Market Close: Munis Weaken On Supply, Softer Treasuries

The municipal bond yield curve steepened Tuesday with longer-dated bonds falling in price as Treasuries weakened and supply edged higher.

Bonds with shorter maturities rallied as investors sold bonds that mature beyond six years in favor of those within the five-year range. Issuers that came to market in the primary also raised yields on bonds maturing beyond six years.

“New deals are coming cheap,” a Chicago trader said. “No deals want inventory paper so they are priced to move.”
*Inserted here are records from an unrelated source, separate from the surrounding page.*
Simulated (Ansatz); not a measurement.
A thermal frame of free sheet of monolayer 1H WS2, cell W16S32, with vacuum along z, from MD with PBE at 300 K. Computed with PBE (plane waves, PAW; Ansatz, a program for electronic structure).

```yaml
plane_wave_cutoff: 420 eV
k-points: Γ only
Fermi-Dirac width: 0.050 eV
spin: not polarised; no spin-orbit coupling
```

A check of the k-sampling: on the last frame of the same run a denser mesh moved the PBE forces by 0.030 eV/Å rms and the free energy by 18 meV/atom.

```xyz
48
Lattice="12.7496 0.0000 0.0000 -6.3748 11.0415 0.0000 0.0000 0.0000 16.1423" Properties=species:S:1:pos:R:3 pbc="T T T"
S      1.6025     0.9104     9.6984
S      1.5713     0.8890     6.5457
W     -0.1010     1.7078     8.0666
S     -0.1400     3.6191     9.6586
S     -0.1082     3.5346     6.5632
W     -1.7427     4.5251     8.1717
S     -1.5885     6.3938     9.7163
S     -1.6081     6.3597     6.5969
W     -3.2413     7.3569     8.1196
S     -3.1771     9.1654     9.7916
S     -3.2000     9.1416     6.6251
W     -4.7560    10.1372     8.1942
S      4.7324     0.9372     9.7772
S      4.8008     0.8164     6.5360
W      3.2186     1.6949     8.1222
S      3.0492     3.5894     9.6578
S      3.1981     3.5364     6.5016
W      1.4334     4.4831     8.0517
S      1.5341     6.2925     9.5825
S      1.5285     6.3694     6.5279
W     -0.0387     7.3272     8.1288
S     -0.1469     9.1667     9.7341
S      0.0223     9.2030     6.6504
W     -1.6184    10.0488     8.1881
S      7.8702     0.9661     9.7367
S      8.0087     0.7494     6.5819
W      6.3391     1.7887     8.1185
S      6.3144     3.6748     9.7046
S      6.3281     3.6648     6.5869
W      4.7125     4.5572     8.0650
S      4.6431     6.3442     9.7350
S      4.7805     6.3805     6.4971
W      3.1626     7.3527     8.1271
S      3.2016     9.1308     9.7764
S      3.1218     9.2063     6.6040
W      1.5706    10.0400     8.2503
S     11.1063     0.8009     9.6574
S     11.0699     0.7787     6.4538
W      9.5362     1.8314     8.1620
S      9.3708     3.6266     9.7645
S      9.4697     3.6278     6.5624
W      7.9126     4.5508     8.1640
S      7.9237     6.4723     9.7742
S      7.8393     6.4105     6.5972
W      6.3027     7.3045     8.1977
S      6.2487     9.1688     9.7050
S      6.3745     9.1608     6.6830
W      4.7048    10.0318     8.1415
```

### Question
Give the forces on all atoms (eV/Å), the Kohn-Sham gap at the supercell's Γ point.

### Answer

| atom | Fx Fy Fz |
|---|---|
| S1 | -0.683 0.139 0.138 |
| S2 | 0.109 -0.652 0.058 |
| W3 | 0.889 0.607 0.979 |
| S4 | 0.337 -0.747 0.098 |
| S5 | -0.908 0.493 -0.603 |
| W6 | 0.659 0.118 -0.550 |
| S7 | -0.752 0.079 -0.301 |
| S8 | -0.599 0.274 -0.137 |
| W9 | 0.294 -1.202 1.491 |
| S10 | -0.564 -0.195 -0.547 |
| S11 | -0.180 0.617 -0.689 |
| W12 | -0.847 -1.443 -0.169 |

Other traders said the tone was steady to weaker after mostly firming last week. “Tuesday morning a lot of new wires come out for the week and I know the larger ones are what people focus on,” a New York trader said. “There was a decent amount of bid-wanted flow, which was moderate this morning.”

In the primary market, Bank of America Merrill Lynch priced for institutions $806.8 million of Hawaii general obligation bonds, following a two-day retail order period. The bonds are rated Aa2 by Moody’s Investors Service and AA by Standard & Poor’s and Fitch Ratings.

Yields on the first series of $635 million ranged from 1.10% with a 5% coupon in 2018 to 4.16% with a 4% coupon and 4.00% with a 5% coupon in a split 2033 maturity. The bonds are callable at par in 2023.

Yields were lowered six basis points in institutional pricing on bonds maturing in 2018 but raised as much as nine basis points on longer-maturing bonds. Yields had already been raised one and two basis points on bonds maturing beyond 2021 from the first retail order period.

The second series of $35.6 million yielded 0.16% with a 5% coupon in 2014.

The third series of $58.6 million yielded 0.36% with 3% and 5% coupons in a split 2015 maturity. Yields were lowered one basis point in institutional pricing.

The fourth series of $27 million yielded 0.57% with 3% and 5% coupons in a split 2016 maturity.

Yields on the fifth series of $50.6 million ranged from 0.85% with a 3% coupon in 2017 to 2.76% with 3% and 5% coupons in a split 2023 maturity. Yields were lowered six basis points in institutional pricing on bonds maturing in 2018 but raised as much as eight basis points further out on the curve. Yields had already been raised one and two basis points on bonds maturing between 2021 and 2023 from the first retail pricing.

B of A Merrill also priced $54.8 million of taxable GOs for Hawaii. The first pricing of $25 million was priced at par to yield from 1.95% in 2018 to 4.80% in 2033. The second series of $29.8 million were priced at par to yield from 1.95% in 2018 to 4.80% in 2033. Bonds in both series are callable at par in 2023.

B of A Merrill also priced for institutions $373.8 million of triple-A rated Massachusetts transportation fund revenue bonds for the accelerated bridge program. Yields ranged from 2.45% with a 5% coupon in 2023 to 4.45% with a 4.375% coupon and 4.13% with a 5% coupon in a split 2043 maturity. The bonds are callable at par in 2021. Yields were raised five basis points on bonds maturing in 2023.

Citi held a second retail order period for $287.6 million of Massachusetts federal highway grant anticipation notes also for the accelerated bridge program. The bonds are rated Aa1 by Moody’s, AAA by Standard & Poor’s, and AA-plus by Fitch. Institutional pricing is expected Wednesday.

Yields ranged from 0.49% with 3% and 4% coupons in a split 2016 maturity to 3.47% with a 4% coupon and 3.27% with 5% coupon in a split 2027 maturity. The bonds are callable at par in 2022. Yields were lowered as much as three basis points on bonds maturing inside 2019.

B of A Merrill priced $462.6 million of New Jersey Economic Development Authority private activity bonds subject to the alternative minimum tax for the Goethals Bridge replacement project. The bonds are rated BBB-minus by Standard & Poor’s and Fitch.

Yields ranged from 3.20% with a 5% coupon in 2020 to 5.85% with a 5.625% coupon in 2052. The bonds are callable at par in 2024.

In the secondary market, trades compiled by data provider Markit showed weakening.

Yields on Temple, Texas, 5s of 2034 jumped seven basis points to 4.19% and Minot, N.D., 4s of 2020 rose five basis points to 2.02%.

Yields on Ohio State Building Authority 5s of 2020 and New York 5.25s of 2022 rose two basis points each to 2.27% and 2.74%, respectively.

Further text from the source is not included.